Assumptions can be dangerous when buying or selling a business, says Jesper Christensen, head of employment at Bircham Dyson Bell

When conducting M&A, it is vital to keep on top of employment law. The Transfer of Undertakings (Protection of Employment) Regulations 2006 (TUPE) apply to a wide variety of business transactions, including buying or selling a business as a going concern and changes in service providers.

TUPE imposes a number of employment related liabilities on employers involved in TUPE transfer situations, including the liability for failure to inform and consult employees about the forthcoming transfer.

Cost implication

Failure to comply with the obligation to inform and consult can render the employer liable for a protective award of up to 13 weeks’ pay per affected employee. Following Susie Radin Ltd v GMB & others (a redundancy consultation case), tribunals have applied this strictly, tending to award 13 weeks’ pay as a matter of course as a punitive measure against the employer.

This issue has been considered again recently in Cable Realisations v GMB, a case which has established the following principles:

1. The obligation to inform affected employees is a discrete obligation which arises even if no measures are contemplated in relation to a transfer.

2. Employers who fail to comply properly with their obligation to inform and consult do not automatically face a protective award of thirteen weeks’ pay per affected employee. Rather, the size of the protective award should reflect the justice of the case.

A further helping hand for employers in TUPE transfer situations also appears to have been provided by Royal Mail v Communication Workers Union.

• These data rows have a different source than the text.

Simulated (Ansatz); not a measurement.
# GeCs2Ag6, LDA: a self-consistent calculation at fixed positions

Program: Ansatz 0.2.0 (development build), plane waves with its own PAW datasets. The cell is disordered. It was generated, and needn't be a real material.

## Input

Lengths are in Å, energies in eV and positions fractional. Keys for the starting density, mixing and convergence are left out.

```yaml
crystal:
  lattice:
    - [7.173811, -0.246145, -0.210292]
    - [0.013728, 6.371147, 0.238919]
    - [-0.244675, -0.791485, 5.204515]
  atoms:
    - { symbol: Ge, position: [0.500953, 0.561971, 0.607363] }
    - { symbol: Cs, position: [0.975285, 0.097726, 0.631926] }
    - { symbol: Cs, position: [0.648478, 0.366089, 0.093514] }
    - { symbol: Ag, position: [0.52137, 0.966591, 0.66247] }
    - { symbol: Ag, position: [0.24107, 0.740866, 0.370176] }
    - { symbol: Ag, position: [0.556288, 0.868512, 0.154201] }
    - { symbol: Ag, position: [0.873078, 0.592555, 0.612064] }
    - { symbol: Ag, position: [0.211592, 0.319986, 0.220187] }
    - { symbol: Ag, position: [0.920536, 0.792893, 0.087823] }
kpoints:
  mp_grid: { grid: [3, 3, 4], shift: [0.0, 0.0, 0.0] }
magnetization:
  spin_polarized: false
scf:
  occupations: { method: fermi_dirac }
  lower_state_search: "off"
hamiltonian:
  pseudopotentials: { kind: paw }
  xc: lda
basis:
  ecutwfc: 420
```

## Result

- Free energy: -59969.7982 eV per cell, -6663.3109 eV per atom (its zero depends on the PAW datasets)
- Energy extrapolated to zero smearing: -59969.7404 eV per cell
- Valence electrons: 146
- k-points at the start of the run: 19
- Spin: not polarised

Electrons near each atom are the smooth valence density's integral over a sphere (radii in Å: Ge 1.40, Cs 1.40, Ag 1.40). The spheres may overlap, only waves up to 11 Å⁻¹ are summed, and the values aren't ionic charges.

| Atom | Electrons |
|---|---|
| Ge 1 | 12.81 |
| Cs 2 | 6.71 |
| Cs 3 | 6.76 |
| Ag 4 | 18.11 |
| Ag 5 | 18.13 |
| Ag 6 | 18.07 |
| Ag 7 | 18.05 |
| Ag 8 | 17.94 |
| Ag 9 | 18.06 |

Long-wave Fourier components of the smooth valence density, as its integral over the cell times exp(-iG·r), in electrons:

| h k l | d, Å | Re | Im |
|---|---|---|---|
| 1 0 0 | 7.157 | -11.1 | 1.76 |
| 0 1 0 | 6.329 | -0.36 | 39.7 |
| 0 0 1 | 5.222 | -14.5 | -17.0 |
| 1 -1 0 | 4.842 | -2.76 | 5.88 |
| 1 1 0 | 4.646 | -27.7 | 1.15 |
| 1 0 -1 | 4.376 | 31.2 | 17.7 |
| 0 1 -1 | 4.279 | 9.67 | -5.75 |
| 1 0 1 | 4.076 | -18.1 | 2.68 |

In this case, Royal Mail took the view that TUPE did not apply to the sale of some Post Office services to WH Smith. The Court of Appeal accepted Royal Mail’s position, holding that the only obligation on a transferor employer is to communicate matters (such as the legal, social and economic implications of the transfer) as it believes them to be.

The Court was persuaded that it was not for the employer to warrant the accuracy of the law. If the employer provides incorrect information as to the legal implications of the transfer, it will not be liable for a failure to inform and consult on the basis of that mistake alone as long as the employer believed that the information was correct.

While this decision may be welcomed by employers, it is likely to prove a problematic decision in less clear cases. Royal Mail was able to show that it genuinely believed that TUPE did not apply to the sale and there was nothing to indicate that this belief was not genuinely held.

Other cases may necessitate the courts having to make an inquiry into the minds of employers to ascertain genuine belief. Employers may struggle to show that their beliefs are genuine, especially in relation to social and economic implications.

Unfortunately, the Court of Appeal has failed to give any particular guidance on this issue, other than to state that it may be difficult for an employer to establish genuine belief if it has failed to take legal advice.